Updated: September 5, 2021 10:12:56 am
In India, September 5 is celebrated as Teachers’ Day as a tribute to the contribution made by teachers to society. Dr Sarvepalli Radhakrishnan — India’s former President, scholar, philosopher and Bharat Ratna awardee — was born on this day in 1888. Born in a poor Brahmin family in Andhra Pradesh’s Tiruttani, Dr Radhakrishnan was a bright student and he completed his studies through scholarships.
The story behind Teachers’ Day
The story behind Teachers’ Day is that when Dr Radhakrishan took the office of the second President of India in 1962, his students approached him to seek permission to celebrate September 5 as a special day. Dr Radhakrishnan instead made a request to observe September 5 as Teachers’ Day, to recognise the contribution of teachers to society.
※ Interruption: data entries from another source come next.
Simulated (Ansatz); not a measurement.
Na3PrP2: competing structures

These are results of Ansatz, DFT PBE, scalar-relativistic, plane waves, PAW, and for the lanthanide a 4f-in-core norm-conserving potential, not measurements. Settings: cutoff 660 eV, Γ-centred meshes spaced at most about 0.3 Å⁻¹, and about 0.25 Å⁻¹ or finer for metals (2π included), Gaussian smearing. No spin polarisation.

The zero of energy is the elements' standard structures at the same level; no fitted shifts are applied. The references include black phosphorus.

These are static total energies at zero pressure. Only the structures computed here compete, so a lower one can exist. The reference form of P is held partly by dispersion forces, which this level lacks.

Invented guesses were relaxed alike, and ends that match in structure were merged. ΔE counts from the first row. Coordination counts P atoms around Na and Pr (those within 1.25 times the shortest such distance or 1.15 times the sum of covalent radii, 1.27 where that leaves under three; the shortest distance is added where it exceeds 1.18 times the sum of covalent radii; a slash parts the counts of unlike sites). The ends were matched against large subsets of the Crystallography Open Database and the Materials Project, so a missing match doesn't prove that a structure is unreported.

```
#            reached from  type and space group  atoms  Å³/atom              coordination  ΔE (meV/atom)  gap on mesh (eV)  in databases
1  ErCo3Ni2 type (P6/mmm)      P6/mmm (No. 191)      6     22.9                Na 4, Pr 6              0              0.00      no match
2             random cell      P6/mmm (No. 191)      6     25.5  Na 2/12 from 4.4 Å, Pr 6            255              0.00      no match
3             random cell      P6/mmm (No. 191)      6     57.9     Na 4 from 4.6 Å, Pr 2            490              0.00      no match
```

Dr Radhakrishnan’s achievements
A great scholar, and philosopher, Radhakrishnan was the first Vice President and second President of independent India. Radhakrishnan graduated with a Master’s degree in Philosophy and authored the book ‘The Philosophy of Rabindranath Tagore’ in 1917 and placed Indian philosophy on the world map. He then held the post of Vice-Chancellor of Andhra University from 1931 to 1936, followed by Vice-Chancellor of Banaras Hindu University (BHU) in 1939, succeeding Madan Mohan Malviya.
Many hats donned by Dr Radhakrishnan
During his lifetime, Dr Radhakrishnan was a meritorious student, a celebrated teacher, renowned author and held different posts. He went on to teach at Chennai’s Presidency College and Calcutta University. As a professor at the Presidency College in Madras and the University of Calcutta, he was popular among students.
“The true teachers are those who help us think for ourselves.” — Dr Sarvepalli Radhakrishnan
He was knighted in 1931 and was awarded the Bharat Ratna — the highest civilian award in India in 1954. He was made an honorary member of the British Royal Order of Merit in 1963.
Pandit Jawaharlal Nehru, who was one of his closest friends, had many great things to say about Dr Radhakrishnan. “He has served his country in many capacities. But above all, he is a great teacher from whom all of us have learnt much and will continue to learn. It is India’s peculiar privilege to have a great philosopher, a great educationist and a great humanist as its President. That in itself shows the kind of men we honour and respect,” said Nehru.